Since the minimal time for a single loop iteration is 5 cycles (involving a register decrement, and a branch), and 5 cycles corresponds to 15 TIA colour-clocks, it follows that our delay-loop approach can only position RESPx writes with an accuracy of 15 TIA colour-clocks. This is fine, though, as the hardware capability of fine-positioning sprites by -8 to +7 pixels perfectly allows the correct position of the sprite to be established.

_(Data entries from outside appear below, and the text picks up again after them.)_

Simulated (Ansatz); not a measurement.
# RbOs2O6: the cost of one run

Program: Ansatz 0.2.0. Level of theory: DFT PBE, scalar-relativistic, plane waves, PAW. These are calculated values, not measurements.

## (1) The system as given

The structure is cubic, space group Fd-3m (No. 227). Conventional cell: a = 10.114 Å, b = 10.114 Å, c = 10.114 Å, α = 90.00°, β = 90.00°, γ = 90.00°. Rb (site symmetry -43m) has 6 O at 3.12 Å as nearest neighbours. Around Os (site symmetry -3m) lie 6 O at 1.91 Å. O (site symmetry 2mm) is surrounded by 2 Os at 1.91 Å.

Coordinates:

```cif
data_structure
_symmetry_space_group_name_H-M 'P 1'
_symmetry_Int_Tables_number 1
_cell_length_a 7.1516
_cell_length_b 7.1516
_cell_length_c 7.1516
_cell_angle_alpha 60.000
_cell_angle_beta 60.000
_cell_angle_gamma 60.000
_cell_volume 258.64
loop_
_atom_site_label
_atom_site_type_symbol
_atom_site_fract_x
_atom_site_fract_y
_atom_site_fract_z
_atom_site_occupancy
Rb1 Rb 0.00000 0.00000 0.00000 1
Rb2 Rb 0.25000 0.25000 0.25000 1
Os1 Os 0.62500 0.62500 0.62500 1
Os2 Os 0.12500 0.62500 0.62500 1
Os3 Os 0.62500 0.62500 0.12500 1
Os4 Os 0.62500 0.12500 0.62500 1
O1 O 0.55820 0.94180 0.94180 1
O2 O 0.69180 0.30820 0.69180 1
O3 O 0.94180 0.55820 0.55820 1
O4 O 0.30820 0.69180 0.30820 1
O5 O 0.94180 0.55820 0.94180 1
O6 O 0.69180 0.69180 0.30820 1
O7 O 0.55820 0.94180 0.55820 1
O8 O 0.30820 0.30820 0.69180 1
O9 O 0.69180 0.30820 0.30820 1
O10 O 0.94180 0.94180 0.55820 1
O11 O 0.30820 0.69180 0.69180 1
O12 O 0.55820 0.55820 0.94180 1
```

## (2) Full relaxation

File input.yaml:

The approach taken previously has been to effectively divide the position by 15 (either through a table-lookup, or 'clever' code which simulated a divide by 15 using a divide by 16 (quick) + adjustment) and use that value as the iteration counter in a delay loop. This approach works, and has been fairly standard for a number of years. This is the approach presented in our earlier tutorial.
A recent posting to the [stella] list of an independant discovery of a 'new' method much improves on this technique. In actual fact, the technique was already known and documented in the list... but for various reasons these things don't always become well-known. The 'new' technique of horizontal positioning rolls the divide-by-15 and the delay loop into a single entity.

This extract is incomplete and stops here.